Just Some Idle Anti-Spam Thoughts

Earlier this year, I came off a five year stint in the anti-spam industry. As such, I tend to try to keep up on the latest in that world. Tonight, I was talking with an acquaintance of mine and the topic of spam came up. I was telling him about the Storm Worm and the relatively new wave of stock pump-and-dump spams with professional-looking PDF attachments as payload. He’s an options trader at SIG and he had a different take on that kind of spam: he told me he had looked at getting into that market! Not spam, mind you, but rather shorting the stocks that are featured in these pump-and-dump spams. Obviously, this is how the originating spammers themselves make money but I never figured a legitimate outfit to get involved with stuff like that (they decided not to, he said). Now, I don’t know if this is true, but he also told me that there are entire hedge funds that just watch the mail streams and look for these pump-and-dumps to make short moves on. I found this fascinating for some reason.

This was on my mind as I was driving home and I wandered a bit in my thinking. I started to think about the work I had done and how I really enjoyed the anti-spam challenge. It seems to me that the fundamental challenges in anti-spam are twofold:

Your opponents are highly motivated because the profit margins are so high (spam is very cheap to create/send)
Commercial filters are bound to increase their effectiveness even in the face of every higher volumes of spam every year

I started thinking harder about that last part and I was thinking, “hmmm… what else has a super low signal:noise ratio?” Then I thought of astronomical observation data. I was talking with someone at Amazon about that very thing and he was telling me that astronomical observation data tends to be huge (~2GB second, raw) and that it contained almost no signal. I wonder what techniques they are using to sift out the meat there and whether or not any of them are applicable to spam filtration. Anybody looked into the parity between these two before?

Finally, I got to thinking about some of the techniques that are in use today and I hit upon an interesting thought I’d never come across before. Distributed reputation services are pretty much the de facto standard these days for all commercial vendors. Every vendor has a different pretentious name for these things but, basically, they constantly update centralized databases of sender reputation in near real-time based on the information about emails flowing into their edge systems. These edge systems can be desktop spam filters (e.g. Cloudmark) or big, honkin’ border MTAs like the SMS 8300 or something in between.

I was thinking, “its easy to do that on one MTA”. Just have the MTA keep a database of reputation information and update it incrementally as new mails flow in and the filter renders a verdict. Hell, if you log your filter verdicts, you could just run through that every hour or so if you wanted it to be not so good.

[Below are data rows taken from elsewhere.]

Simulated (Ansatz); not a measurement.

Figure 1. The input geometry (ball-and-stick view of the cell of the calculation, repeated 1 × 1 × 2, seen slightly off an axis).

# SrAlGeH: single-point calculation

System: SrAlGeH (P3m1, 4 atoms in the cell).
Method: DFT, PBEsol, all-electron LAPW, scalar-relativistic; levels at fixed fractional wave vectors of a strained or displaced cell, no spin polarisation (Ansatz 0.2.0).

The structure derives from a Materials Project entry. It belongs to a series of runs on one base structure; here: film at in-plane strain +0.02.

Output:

However, then I thought, “hmmm… I wonder what the marginal value of a distributed reputation service is?” Meaning: what’s the difference in value between a purely on-box reputation database versus one that takes feeds (albeit updated more slowly) from a network of border MTAs? Given that all of these services (with the exception of Vipul’s Razor) are commercial I would have expected to see a showdown in some magazine by now. I guess since they are just pieces of a larger product they are not usually featured on their own (except SenderBase, which IronPort can’t shut up about).

Still, I think that’d be an interesting analysis to really profile the ROI and particulars on a distributed reputation service like that versus purely local reputation information. One could find the theoretical optimal number of nodes in said network and find out the scaling model of a service like that along a bunch of different metrics, etc. You could even throw some agent-based modeling at it and simulate Internet conditions to see more pros/cons of each. Has anyone else ever heard of an analysis like this?

Then, I was thinking, “dood its late…”